It looks as if Barclays’ iShares exchange traded fund business will be sold to a Luxembourg-based global private-equity firm.
It looks as if Barclays’ iShares exchange traded fund business will be sold to a Luxembourg-based global private-equity firm.
“We now have a preferred bidder, CVC Capital Partners,” London-based Barclays PLC said in a statement today.
Barclays was scant on details, but the sale, expected to be finalized as early as the end of this week, is expected to fetch between $4 billion and $5 billion.
As of Dec. 31, iShares was the largest ETF provider in the United States by assets, with $254.7 billion spread across 178 ETFs.
Barclays announced this month that it was in discussions to sell the iShares business, one of its crown jewels, as the bank looks to raise cash to bolster its capital base.
The sale is expected to be limited to the iShares business, not the bank's San Francisco-based Barclays Global Investors unit, of which iShares is a part.
Reaction to the proposed sale is mixed.
“I think it could have some troubling aspects for [ETF] investors,” said Jim Lowell, the Needham, Mass.-based editor of Forbes ETF Advisor, a monthly newsletter.
That’s because private-equity firms don’t buy companies as a long-term investment, said Mr. Lowell, who is also a partner and chief investment strategist of Adviser Investment Management Inc., a Newton, Mass., firm with about $1 billion under management.

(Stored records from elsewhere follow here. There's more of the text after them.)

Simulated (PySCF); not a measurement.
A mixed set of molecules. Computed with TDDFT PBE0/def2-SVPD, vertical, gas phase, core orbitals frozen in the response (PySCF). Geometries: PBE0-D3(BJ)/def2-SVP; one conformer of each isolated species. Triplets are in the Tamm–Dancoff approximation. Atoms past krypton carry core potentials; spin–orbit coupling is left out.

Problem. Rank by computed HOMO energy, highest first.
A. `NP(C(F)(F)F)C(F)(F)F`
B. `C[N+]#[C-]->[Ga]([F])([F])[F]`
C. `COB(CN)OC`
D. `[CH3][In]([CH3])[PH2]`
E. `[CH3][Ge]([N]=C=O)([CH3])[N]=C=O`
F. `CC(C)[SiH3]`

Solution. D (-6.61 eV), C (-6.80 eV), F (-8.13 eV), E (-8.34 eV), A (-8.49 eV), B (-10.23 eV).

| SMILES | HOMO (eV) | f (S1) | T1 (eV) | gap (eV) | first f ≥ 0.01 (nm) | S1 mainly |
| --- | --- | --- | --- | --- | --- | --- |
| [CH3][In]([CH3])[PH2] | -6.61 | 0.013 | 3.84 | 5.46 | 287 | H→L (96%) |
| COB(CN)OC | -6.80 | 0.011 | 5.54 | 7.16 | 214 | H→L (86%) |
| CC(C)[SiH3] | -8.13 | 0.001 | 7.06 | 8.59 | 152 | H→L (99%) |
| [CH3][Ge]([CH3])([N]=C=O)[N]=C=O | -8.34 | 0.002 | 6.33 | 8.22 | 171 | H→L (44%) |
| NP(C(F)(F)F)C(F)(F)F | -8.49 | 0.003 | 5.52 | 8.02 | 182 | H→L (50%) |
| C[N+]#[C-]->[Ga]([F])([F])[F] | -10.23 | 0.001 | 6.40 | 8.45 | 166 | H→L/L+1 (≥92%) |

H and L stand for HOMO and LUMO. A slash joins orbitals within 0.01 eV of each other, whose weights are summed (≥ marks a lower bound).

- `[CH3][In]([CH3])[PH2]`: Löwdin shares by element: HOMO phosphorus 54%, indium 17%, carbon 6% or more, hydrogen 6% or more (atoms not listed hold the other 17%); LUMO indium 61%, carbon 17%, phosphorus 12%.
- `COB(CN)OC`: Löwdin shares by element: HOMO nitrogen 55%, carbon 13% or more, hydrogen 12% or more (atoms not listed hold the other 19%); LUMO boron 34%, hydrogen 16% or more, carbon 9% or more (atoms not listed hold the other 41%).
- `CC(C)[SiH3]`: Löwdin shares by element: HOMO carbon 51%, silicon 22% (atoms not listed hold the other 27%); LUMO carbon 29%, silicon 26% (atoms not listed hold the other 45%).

Private-equity firms buy companies with the intention of selling them for a short-term gain, putting their interests at odds with those of long-term fund shareholders, he said.
That may be true, but the fact that anyone is willing to pony up the cash for an ETF company in a time when credit to finance such deals is hard to come by proves that ETFs are the way of the future, said Sean O'Hara, president of Paoli, Pa.-based RevenueShares Investor Services, a division of Pacer Financial Inc.
“As an ETF participant, we would view it as a positive sign that we’re in the right business,” he said.